Frank Callahan, President of the Massachusetts Building Trades Council, told the Boston Globe: “We always thought we were going to win handily.  The members have been really working hard. This will mean about 6,500 jobs.”

Plans for resort casinos in Springfield and Everett can now begin. A slot parlor in Plainville could be open by June of 2015.  

Representatives of MGM Springfield said that survey work for their casino would begin post haste and that an official groundbreaking ceremony could take place by the spring.  At an election night gathering, Springfield Mayor Domenic Sarno proclaimed, “I think it’s time to get the shovels in the ground.”

The anti-casino crew has some fight left in it, though.  John Ribeiro, leader of the Repeal the Casino Deal campaign, told the Boston Globe that his supporters “may try again someday to ban the casino industry from Massachusetts.”

Graciously, the victors are not acting spoiled. Commission chairman Steve Crosby said in a statement:

“We realize that approximately 41 percent voted in favor of the ballot initiative, and it is our job to continue to earn the confidence of all the people in Massachusetts — proponents and opponents alike.”

Gaming companies moved forward despite the risk of appeal and their, um, gamble paid off. From the Globe:

Penn National Gaming is midway through construction of the slot parlor in Plainville, after choosing to break ground last spring despite the threat of repeal. The risk paid off for Penn: The company’s Plainridge Park parlor is due to open in mid-2015, more than six months sooner than if the company had delayed construction until the repeal was settled. Penn has committed to preserving harness racing at the site, the only functioning harness track in the state.

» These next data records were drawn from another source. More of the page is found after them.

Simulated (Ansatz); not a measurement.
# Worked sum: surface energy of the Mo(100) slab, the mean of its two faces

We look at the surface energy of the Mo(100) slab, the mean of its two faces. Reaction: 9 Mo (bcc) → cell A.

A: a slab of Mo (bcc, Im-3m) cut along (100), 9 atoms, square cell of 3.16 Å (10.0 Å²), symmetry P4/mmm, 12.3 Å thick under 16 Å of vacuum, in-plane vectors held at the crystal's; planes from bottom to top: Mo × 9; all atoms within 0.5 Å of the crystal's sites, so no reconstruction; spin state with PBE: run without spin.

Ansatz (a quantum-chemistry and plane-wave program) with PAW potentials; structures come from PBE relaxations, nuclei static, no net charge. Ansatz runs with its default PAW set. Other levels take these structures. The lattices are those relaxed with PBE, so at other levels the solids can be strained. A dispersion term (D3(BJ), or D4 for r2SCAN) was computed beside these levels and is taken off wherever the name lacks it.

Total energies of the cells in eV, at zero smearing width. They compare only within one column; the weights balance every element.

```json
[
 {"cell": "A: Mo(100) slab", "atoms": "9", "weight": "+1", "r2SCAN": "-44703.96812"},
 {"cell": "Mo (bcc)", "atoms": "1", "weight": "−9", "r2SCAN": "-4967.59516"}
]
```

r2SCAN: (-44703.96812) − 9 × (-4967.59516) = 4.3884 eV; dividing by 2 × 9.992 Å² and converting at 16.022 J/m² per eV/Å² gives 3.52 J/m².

“We’re just so grateful to the voters for a chance to bring this project to fruition,” said Eric Schippers, a Penn senior vice president. “There was a lot on the line for us.” In addition to more than $100 million already invested, “there were real people with real jobs.”

These jobs are not only for construction workers either.  Through late October, more than 2,700 people had applied to work at the Plainville casino despite its uncertain future.